It is one of the most iconic album covers of all time, and can still be seen today on music t-shirts around the world – but now the Banana album cover seen on the 1967 classic ‘The Velvet Underground & Nico’ has found itself at the centre of a legal wrangle.
The Velvet Underground, or more properly founders Lou Reed and John Cale, have filed a lawsuit against the Andy Warhol Foundation after it sold the pop artist’s Banana design to IT giant Apple. The image is being used on various iPhone and iPad products, and this has enraged the artwork’s original benefactors, who argue that the Banana is not only symbolic of The Velvet Underground itself – and is widely seen as one and the same thing by the band’s fans – but by selling the image to a computer company, the Andy Warhol Foundation is tarnishing The Velvet Underground’s name and linking them to a product they would never commercially endorse.
The legal challenge could well founder, however, because the famous artwork used on the album cover was never copyrighted by Andy Warhol himself. Instead, the artist licensed the image from an advert, much as he did his equally famous Campbells soup cans.

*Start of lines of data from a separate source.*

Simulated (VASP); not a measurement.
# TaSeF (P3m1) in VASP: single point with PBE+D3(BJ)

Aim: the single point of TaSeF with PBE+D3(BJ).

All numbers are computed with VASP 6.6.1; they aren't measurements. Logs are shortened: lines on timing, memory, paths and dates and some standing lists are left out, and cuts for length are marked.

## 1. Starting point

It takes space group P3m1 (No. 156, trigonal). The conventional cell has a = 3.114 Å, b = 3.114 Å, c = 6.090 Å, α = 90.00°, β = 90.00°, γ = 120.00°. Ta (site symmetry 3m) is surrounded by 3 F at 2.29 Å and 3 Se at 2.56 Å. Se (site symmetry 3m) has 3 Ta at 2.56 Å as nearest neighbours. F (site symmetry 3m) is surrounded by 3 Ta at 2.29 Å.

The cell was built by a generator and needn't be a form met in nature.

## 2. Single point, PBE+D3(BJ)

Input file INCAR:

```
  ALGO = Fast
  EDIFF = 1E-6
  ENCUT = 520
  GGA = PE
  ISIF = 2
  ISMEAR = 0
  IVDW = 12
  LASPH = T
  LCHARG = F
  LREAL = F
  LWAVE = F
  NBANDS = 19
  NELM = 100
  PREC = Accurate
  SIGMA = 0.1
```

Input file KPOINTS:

The Velvet Underground & Nico is widely agreed to be one of the most important and influential rock albums of all time, although when it was released in 1967 it was actually a commercial flop – with its dark and moody tone contrasting starkly with the bright psychedelia characterised by the hugely successful Sergeant Pepper’s Lonely Hearts Club Band, by The Beatles. Whereas the latter album spent 15 weeks at number one in the US Billboard album charts after its release on June 1, 1967. Conversely, The Velvet Underground & Nico crept into the Billboard chart in May 13, 1967 at #199 and had dropped out again in less than a month, having reached only #177 during that time. Its controversial content didn’t help it commercially, with major record store chains refusing to stock it and radio stations refusing to play it.
The real story comes decades later afterwards, with the album being rediscovered and praised to the rafters by critics and the public alike, as well as its great influence on later bands. Rolling Stone magazine, in its 2003 list of The 500 Greatest Albums of All Time, gave it 13th place and declared it “the most prophetic rock album ever made.”